Sunday, February 1, 2009

Teenage Suicide. Don't do it.

A very close friend of mine committed suicide when we were 18. If he were alive, he would have turned 31 today and none of the things that mattered to him them would matter now. He'd probably be living in New York, maybe as a working artist. He'd be funny and charming and talented and women would be falling in love with him, but he'd probably be gay. He most certainly wouldn't be buried in a graveyard next to the Hooters in Jonesboro.

Maybe we'd still keep in touch. We'd be "friends" on myspace and I'd send him occasional emails when I was feeling nostalgic and we'd commiserate about growing up together in suburban Georgia and how far we'd come. About how we used to be so sad, but about what?

If he were alive, where would I be? Maybe I would have graduated from Georgia Tech, instead of plummeting into a horrible depression that lasted for at least five years, which rendered me completely useless in matters of calculus and chemistry. I certainly would have never met my husband and if I had, I would have never understood him.

I suppose, eventually, I would have lost my innocence nonetheless, maybe when my father died. Maybe, if I hadn't spent five years of my life grieving for the loss of my friend, I would still have some grief left for my father.

Death is like a stone thrown into a lake. Some of us get caught in the ripples, and pulled from the current of our lives. We get caught up and sucked under, but if you manage to escape the undertow, you emerge born again. A new person.

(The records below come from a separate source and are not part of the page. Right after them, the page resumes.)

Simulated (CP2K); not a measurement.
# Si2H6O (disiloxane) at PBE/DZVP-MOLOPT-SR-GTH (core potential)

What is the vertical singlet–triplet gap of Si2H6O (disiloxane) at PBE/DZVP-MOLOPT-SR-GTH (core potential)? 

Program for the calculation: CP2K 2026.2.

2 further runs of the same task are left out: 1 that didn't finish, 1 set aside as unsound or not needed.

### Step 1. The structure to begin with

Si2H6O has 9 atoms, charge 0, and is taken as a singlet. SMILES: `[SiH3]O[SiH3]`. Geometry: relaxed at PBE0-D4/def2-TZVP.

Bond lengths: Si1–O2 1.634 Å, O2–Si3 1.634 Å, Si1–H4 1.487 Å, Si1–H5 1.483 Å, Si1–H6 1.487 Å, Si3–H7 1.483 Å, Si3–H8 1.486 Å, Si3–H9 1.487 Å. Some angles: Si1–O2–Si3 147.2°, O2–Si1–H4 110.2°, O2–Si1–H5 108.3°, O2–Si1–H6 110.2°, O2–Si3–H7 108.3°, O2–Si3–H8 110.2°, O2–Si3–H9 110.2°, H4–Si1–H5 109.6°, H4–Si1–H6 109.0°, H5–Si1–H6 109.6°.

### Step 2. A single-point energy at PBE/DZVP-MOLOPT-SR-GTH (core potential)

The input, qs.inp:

When he was alive, I defined myself by our friendship and after his death, I defined myself by my grief. And while I'm sure the immature 18-year-old version of him would appreciate my grief, I have to believe that the adult version, the person that never existed, would want me to finally, after 12 years of grief, learn to define myself by who I want to be, and not by the circumstances of other people's lives.

Tomorrow is Groundhog Day, but I won't be in Punxsutawney waiting for a rodent to tell me that spring is coming early this year.